Average Rating: 
Rating: - Terrorist Utopia
You'll read Bel Canto and get caught up in the development of some unusual and captivating relationships all with a sense of doom. A hostage taking just can not end well but you'll find yourself praying that it will.In some third world South American country guerillas have taken over the Vice President's home and end up keeping 60+ V.I.P.'s and one internationally famous soprano hostage for four months. Incredibly, they begin to build a routine that becomes almost utopian for some of the terrorists and hostages alike. Patchett took her inspiration from the real hostage taking at the Japanese Embassy in Peru six years ago which also lasted about four months. I like her interpretation that human beings will try to make a sense of home wherever they are if they are there long enough and I wish I could find out more about what the experience was for the real hostages. Bel Canto is not great literature but it is a compelling read, I recommend it highly as a book club read.
Rating: - Are you all in another dimension? This book was terrible!
I was completely disappointed. The unlikeliness of the hostage situation, the sheer boredom of the novel until at least page 200 and then the hideous ending...Truly not worth the read.
Rating: - Good beginning come to a bad end...

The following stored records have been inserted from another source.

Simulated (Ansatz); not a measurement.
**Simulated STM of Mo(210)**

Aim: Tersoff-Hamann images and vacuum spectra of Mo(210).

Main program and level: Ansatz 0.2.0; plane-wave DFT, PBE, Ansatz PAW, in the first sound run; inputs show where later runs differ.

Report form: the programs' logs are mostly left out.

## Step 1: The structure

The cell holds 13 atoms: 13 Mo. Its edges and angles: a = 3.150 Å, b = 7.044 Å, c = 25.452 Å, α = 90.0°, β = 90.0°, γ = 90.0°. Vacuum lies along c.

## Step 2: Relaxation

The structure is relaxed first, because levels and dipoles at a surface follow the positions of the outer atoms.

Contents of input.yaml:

I didn't read this book, I devoured it. I did notice the grammatical impenetrability of some of the prose - perhaps I was just being kind but I attributed that to the writer's desire to make the style somewhat breathless, even as the events she was describing could get to be.I fell for the whole thing, hook, line and sinker. I loved these people. I wanted them to be okay. I found the story engaging, the soprano indomitable (aren't we all?), and the music handled perfectly. That's where the bad end part comes in. After some two hundred pages of build-up, during which we begin to feel like we know these characters, the ending is bundled up and off-stage in about four pages, leaving me feeling a little like I got the bum's rush. I just wanted MORE...I was left entirely unsatisfied by the author's uncomprising butchery of the terrorists, along with perhaps the best-loved of the hostages. I was left more than unsatisfied by her refusal to follow up on ANY of the others except Gen, Roxane, and Simon. And I was utterly mystified by the marriage of Gen and Roxane; it just made no sense to me at all, partly because I was given no context for it. So I do recommend this because there is much to love - but prepare to be disappointed in the end.